Liquidation follows SEC suit against Cayman 'pump and dump' bank
Chris Hamblin, Editor, London, 23 February 2015
Cayman's Caledonian Bank's shareholders have called in the receivers as a result of the US Securities and Exchange Commission charging it and four other offshore entities with offering and selling unregistered penny stocks into the public markets.
In a writ issued in the Southern District of New York, the regulator is seeking 'disgorgement' of ill-gotten gains, plus civil penalties. The five defendant entities are Cayman Islands-based Caledonian Bank Ltd and Caledonian Securities Ltd, i.e. the bank's brokerage, Belize-based Clear Water Securities Inc and Legacy Global Markets SA, and Panama-based Verdmont Capital SA. The SEC believes that they reaped more than $75 million in illegal sales perpetrated against American investors. The SEC has also obtained an emergency court order freezing whatever assets of these entities are located in the United States.
The SEC alleges that the Defendants sold penny stocks in unregistered distributions from their US brokerage accounts of four shell company issuers, namely Swingplane Ventures Inc, Goff Corp, Norstra Energy Inc and Xumanii Inc. Each of the unregistered distributions took place through virtually the same scheme. The issuers first sent the SEC bogus 'S-1' forms that purported to register sales of securities to public investors when, in fact, no bona fide sales occurred because the securities purportedly sold remained in the control of the issuers and their affiliates. In the sham offerings, the issuers pretended to sell securities to investors residing in such places as Serbia, Mexico, Ireland, Norway, Panama and Jamaica, while the issuers or their affiliates maintained control and possession of the stock certificates in a scheme where:
- restricted stock was passed off as "free trading" unrestricted stock;
- the share certificates issued were subsequently transferred, without restrictive legends, to the defendants; and
- the defendants deposited the shares into their US brokerage accounts and sold them on to the public.

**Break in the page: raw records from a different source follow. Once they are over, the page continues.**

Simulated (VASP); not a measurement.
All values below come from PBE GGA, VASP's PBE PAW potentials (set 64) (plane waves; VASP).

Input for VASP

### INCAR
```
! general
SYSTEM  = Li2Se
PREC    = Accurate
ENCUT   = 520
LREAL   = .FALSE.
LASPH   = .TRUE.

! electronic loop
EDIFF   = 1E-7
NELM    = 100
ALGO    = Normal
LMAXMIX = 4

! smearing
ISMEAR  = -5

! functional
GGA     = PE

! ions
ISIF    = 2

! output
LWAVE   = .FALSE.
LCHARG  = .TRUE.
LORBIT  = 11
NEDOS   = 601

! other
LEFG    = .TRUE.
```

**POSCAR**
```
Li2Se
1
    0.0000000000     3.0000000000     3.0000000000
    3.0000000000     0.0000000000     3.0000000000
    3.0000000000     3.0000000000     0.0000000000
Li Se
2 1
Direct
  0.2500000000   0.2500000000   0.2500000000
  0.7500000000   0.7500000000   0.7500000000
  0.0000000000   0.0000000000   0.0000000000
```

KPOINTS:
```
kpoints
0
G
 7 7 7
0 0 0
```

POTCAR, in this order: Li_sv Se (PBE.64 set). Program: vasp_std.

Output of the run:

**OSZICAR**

The complaint further alleges that the issuers or their affiliates directed the transfers of restricted securities to the defendants, often through various offshore nominee entities intended to conceal the securities' beneficial ownership. Once the shares, which were controlled throughout by the issuers or its affiliates, were held in names of the defendants, the shell company issuers announced a reverse-merger or business combination with a purportedly operating enterprise. The defendants then offered and sold into the public markets hundreds of millions of shares of the four issuers in unregistered distributions all at once and to the sound of trumpets. Each of the four stocks lost virtually all of their market value within months.
According to the Cayman Compass, the consolidated financial statements for Caledonian Bank show total assets of US$618 million, total liabilities of US$593 million and shareholder’s equity of $25 million. There has been a run on the bank.